The 3-6 Brewers have a day off today, and depending on how you look at it that’s either a good thing or a bad thing. They’re in the midst of a five game losing streak, and everything possible is going wrong. Starting pitching is struggling. Relief pitching, including Rollie Fingers, has been awful. The offense, until the final game of the Rangers’ series, has done nothing of late.
On the other, it just gives you another day to think about how badly things are going. Many players will tell you that when in the middle of a losing streak, they want to get back out there as soon as they can to end it. Too much down time can just make it worse.
It also gives us writers time to over analyze things. The first nine games have been a disappointment. In an effort to avoid overreacting, I’ll refrain from saying “massive” disappointment. But it’s been awfully bad.
Bob McClure has been the only dependable starter in the rotation, yet he’s been used mainly as a reliever thus far. Considering he and (when he’s needed) Randy Lerch have the least expected of them, that’s a problem (oh, and Lerch has a 9.00 ERA). Pete Vuckovich and Mike Caldwell, the top two arms in the rotation, set the tone with wildness and an inability to get outs. Moose Haas, if it’s possible, has been even worse.

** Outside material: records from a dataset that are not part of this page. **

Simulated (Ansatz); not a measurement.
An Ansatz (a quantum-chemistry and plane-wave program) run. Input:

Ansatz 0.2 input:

But is this really a surprise? Starting pitching wasn’t a strength last season, either. Very few changes were made over the winter. Why was the rotation not addressed?
Possibly the biggest concern is the bullpen. You can’t really say there’s a bright spot of the bunch. Sure, Jamie Easterly has a 2.45 ERA, but he’s been used sparingly (three appearances). Jerry Augustine was fantastic in 4 2/3 innings of scoreless relief of an April 15 loss to the Indians, but that was his only appearance. Rookie Doug Jones has a 10.13 ERA. Dwight Bernard’s at 6.14.
The biggest concern has to be Rollie Fingers. In three appearances, he’s lost two games and blown a save (though that ended up being a win). His ERA is 5.14 and he’s nowhere near the dominant pitcher who took home all of the hardware last season. At 35-years-old, is the end near? Does he have anything left?
If he doesn’t, this team is in deep trouble. Again, the Brewers did little to address what was a weakness (the bullpen) over the winter.
There are some factors in the Brewers’ favor. Injuries have slowed the team down, and when healthy they’ll be better. Whether coincidental or not, the team has been horrible with Robin Yount out of the lineup and terrific when he’s in it. He should return shortly.
Ted Simmons missed the first handful of games with a calf injury and has taken a while to get going since his return. You could possibly chalk up his slow start to that injury, but he wasn’t a productive hitter last season either.
Charlie Moore, who replaced Simmons to start the season and performed so well that he won the right field job when Simmons returned, recently injured his groin. Jim Slaton, probably the most valuable player not named Rollie Fingers in the bullpen, hopes to come off of the DL in a week or so. This team should get better.
But while we’re not in panic mode yet, and while the team is surprisingly only a game and a half out of first, something needs to change soon. While we can’t necessarily count on the back of the rotation, Vuckovich and Caldwell must find their games. Rollie Fingers needs to turn things around. The offense should rebound, but if they don’t…?
We came into this season with great expectations. The Brewers, though they didn’t make it past the Yankees last season in a screwy playoff format, actually had the best record of all American League East teams. Many experts were picking the Brewers to win the division and even the World Series this season.
When expectations are missed, someone needs to take the fall. And as much as I like manager Buck Rodgers, we’ll be talking more and more about his job if things don’t turn around soon. This team is talented and not playing to its collective potential. It’s the manager’s job to make sure that happens.